When delete_var is called, a local allocation will be deallocated using the DataType's deallocator, and an extern allocation will simply be unregistered. The memory manager's destructor will deallocate all local allocations.

Each AllocInfo contains the name, DataType, starting address, and size of the allocation. This means that given an address, the memory manager can locate the allocation that contains it, and then use its DataType to figure out the exact name of the variable at that location.

DataType

The DataType is the base class of a hierarchy of types that can be composed to represent all types. Each data type has a size, string representation, and an allocator and deallocator for the type. Subclasses hold information and operations specific to their own structure.

Types that represent a literal (string, primitive) have the ability to get or set a value given an address.
CompositeDataType has a map of its member's members, including member name, DataType*, and offset of each.
ArrayDataType has the number and DataType* of it's elements, from which it can calculate the offset of each.

Some DataType subtypes need to take the type they are representing as a template parameter

SpecifiedPrimitiveDataType <T>
SpecifiedCompositeDataType <T>
SpecifiedSequenceDataType <T>

C++ does not allow for a virtual templated function, which is necessary for implementing visitor algorithms, so these must inherit from a non-templated class that introduces the specialized interface.

Algorithms over DataTypes

In order to write effective algorithms over DataTypes, you must have access to the subclass's interface. This is accomplished by implementing a visitor pattern with double dispatch.

The DataType interface has this method to accept a visitor:

bool DataType::accept (DataTypeVisitor* visitor);

The DataTypeVisitor interface has specialized functions for each visitiable DataType subclass:

virtual bool visitPrimitiveDataType(const PrimitiveDataType* node) = 0;
virtual bool visitEnumeratedType(const EnumDataType* node) = 0;
virtual bool visitCompositeType(const CompositeDataType* node) = 0;
virtual bool visitArrayType(const ArrayDataType* node) = 0;
virtual bool visitPointerType(const PointerDataType* node) = 0;
virtual bool visitStringType (const StringDataType* node) = 0;
virtual bool visitSequenceType(const SequenceDataType*  node) = 0;

Each visitable DataType implements the accept method by passing its this pointer into the appropriate visitor method, such as:

bool CompositeDataType::accept (DataTypeVisitor * visitor) const {
    return visitor->visitCompositeType(this);
}

Using this method, a Visitor class can traverse the DataType tree without having to use dynamic_cast.

All algorithms in the Algorithm/ folder work by implementing a visitor class. Since a visitor class cannot change the arguments or return value of the visit methods, it must keep intermediate state as member variables in itself. The visitor classes are meant to be "one-shot", and the intended entry points are in the DataTypeAlgorithm namespace.

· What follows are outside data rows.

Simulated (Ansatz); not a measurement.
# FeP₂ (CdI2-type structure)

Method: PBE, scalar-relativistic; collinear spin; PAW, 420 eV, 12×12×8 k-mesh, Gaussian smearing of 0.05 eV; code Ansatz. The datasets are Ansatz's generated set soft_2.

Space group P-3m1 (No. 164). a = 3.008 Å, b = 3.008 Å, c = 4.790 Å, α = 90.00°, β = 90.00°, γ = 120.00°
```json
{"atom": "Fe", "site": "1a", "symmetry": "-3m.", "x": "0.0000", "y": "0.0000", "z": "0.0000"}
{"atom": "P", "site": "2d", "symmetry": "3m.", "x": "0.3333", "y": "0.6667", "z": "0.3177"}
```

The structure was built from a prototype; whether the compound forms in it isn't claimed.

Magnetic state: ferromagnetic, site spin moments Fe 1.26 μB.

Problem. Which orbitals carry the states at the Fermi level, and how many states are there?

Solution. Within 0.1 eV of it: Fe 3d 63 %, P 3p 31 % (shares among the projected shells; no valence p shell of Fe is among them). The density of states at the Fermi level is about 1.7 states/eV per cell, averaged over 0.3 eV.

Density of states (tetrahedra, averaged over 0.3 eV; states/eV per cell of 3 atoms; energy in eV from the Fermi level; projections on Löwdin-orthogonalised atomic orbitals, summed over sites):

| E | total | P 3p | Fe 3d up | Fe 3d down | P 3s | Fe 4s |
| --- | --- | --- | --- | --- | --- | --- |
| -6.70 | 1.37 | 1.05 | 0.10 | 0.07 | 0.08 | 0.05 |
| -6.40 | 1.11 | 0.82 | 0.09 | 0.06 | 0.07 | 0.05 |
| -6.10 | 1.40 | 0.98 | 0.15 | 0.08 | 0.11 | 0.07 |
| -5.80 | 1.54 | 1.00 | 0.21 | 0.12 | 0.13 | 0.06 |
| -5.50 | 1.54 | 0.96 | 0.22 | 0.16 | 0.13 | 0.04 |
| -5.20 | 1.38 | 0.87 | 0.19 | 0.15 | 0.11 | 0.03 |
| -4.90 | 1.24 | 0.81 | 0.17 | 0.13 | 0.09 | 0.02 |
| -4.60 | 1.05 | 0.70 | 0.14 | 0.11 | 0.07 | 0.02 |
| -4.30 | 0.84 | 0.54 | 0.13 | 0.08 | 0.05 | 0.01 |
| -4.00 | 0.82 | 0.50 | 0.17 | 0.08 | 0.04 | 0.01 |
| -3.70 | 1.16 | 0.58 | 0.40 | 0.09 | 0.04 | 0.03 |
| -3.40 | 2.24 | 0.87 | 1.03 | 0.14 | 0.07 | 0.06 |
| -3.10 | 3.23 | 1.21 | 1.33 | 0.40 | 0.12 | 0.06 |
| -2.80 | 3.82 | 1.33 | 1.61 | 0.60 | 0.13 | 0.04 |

Visitor algorithms can traverse an entire tree (FindLeaves, PrintValue), search the tree (LookupNameByAddressAndType, LookupAddressAndTypeByName), or execute one specific operation with target type(s) on a DataType* value (GetValue, AssignValue, ResizeSequence).

This is really important - the key concept that makes the DataType concept work is that there is NEVER any special case code for a subType within a datatype, or really within any of the bigger management structures. ALL of this special case code should only ever exist in the Visitor algorithms. Within the visitor methods, the same concept applies - the visitCompositeType method should NEVER have special case code that depends on the type of a member, it should always just recurse into it or pass to another visitor algorithm.

Checkpointing

The checkpoint strategy is overall the same as current Trick, but the implementation is very different.

The CheckpointAgent interface is replaced with a simplified interface, so checkpoint agents that use different formats could easily be written.

The default checkpoint agent here is called J_CheckpointAgent (for Jackie checkpoint agent i guess) which writes checkpoints in the same format as the current default Trick checkpoint agent, with some small addditions.

Local variable declarations come first, then all assignements.

The difference is the addition of commands. There are 2 commands implemented -

CLEAR_ALL_VARS

RESIZE_STL

These are pretty loose, and could easily be changed. The RESIZE_STL command MUST be present and before any assignments in the STL to ensure that the stl that is being restored has the correct capacity.

Checkpointing with Pointers

This library handles checkpointing pointers the same way that Trick currently does. However, the visitor algorithms LookupAddressAndTypeByName and LookupNameByAddressAndType make it really easy to do this compared to the current Trick implementation.

Composite Types

Composite types are defined by template specialization. This done to implement inheritance.

Consider the class structure:

struct A {
    int a;
};
 
struct B : public A {
    double b;
};
 
struct C : public B {
    std::string c;
};

The CompositeDataType for the grandparent class, A, would look like:

// ICG generated DataType definition for A
template <>
class SpecifiedCompositeType<A> : public CompositeDataType {
 
    public:
    SpecifiedCompositeType() : CompositeDataType("A", sizeof(A), &construct_composite<A>, &destruct_composite<A>) {}
 
    MemberMap& getMemberMap () {
        static MemberMap member_map = {
            {"a", StructMember("a", "int", offsetof(A, a))},
            
        };
        return member_map;
    }
 
    template<typename Derived>
    static MemberMap applyMembersToDerived () {
        MemberMap derived_member_map = {
            {"a", StructMember("a", "int", offsetof(Derived, A::a))},
            
        };
        return derived_member_map;
    }    
}

The getMemberMap() function simply returns a statically defined map containing all the member information. This is used at runtime.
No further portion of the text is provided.